Ego (as related to screenwriting)
April 20, 2007
Check out the ego on Quentin Tarantino (emphasis mine):
Our original idea was to do a horror double feature. The genre I wanted to tackle was slasher films, because I’m a big fan of late-’70s, early-’80s slasher films. The only thing was, what makes them so good is the genre is so rigid. And I had an idea about a guy who kills girls with his car as opposed to a machete, and I put it in a slasher-film structure. Other than the big car moments, though, my thing could be a Eugene O’Neill play. These girls just talk and talk and talk. If it wasn’t for the car stuff, I could do my thing on stage. more>>
Apparently, Eugene O’Neill’s work is just “talk and talk and talk” – as long as you have a lot of talking, your work is as good as a Eugene O’Neill.

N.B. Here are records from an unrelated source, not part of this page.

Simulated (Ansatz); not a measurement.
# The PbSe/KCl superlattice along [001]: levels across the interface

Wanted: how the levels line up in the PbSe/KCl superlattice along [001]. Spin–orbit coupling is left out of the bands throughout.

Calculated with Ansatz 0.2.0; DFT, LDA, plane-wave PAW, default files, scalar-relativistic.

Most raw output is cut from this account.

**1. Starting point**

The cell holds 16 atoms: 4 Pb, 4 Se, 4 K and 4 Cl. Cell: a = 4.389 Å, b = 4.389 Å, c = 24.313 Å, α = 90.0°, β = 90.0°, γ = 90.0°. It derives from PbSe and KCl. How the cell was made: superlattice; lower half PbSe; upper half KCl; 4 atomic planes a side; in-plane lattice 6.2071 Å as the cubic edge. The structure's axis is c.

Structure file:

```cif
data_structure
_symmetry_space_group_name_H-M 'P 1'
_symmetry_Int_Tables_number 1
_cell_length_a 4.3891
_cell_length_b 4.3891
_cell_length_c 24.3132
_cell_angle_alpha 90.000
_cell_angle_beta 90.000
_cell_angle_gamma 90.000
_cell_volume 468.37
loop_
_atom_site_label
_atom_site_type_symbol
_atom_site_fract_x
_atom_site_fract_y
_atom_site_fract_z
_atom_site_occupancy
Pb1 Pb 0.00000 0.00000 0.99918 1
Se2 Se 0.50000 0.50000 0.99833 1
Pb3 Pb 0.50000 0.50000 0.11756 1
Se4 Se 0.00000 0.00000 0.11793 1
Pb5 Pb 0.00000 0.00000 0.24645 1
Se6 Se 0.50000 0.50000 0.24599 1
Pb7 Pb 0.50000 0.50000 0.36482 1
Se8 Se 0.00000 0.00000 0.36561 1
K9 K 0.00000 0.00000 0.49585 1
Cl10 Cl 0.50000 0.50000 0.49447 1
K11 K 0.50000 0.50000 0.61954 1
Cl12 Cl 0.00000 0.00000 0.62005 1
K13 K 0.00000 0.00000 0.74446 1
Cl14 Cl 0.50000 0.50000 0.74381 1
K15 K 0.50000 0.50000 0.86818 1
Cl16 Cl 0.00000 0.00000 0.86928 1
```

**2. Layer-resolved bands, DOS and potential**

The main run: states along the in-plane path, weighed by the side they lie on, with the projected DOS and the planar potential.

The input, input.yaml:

It’s interesting how Tarantino is aware of the biggest fault I have with Death Proof, but sees it as a good thing. I think at this point he’s so surrounded by sycophants willing to praise his screenwriting abilities and “ear for dialogue” that they’re unwilling to tell him when it goes on for WAY too long and stalls the movie in its tracks. Yes, Pulp Fiction and Reservoir Dogs had lots of dialogue, but that doesn’t mean that Tarantino’s dialogue is always appropriate for the scene or the plot.
Also – playwrights may be able to take any given subject matter and turn it into great theater (as Arthur Miller did to an average salesman), but I doubt a Pulitzer will ever be awarded to a story about “a guy who kills girls with his car as opposed to a machete.”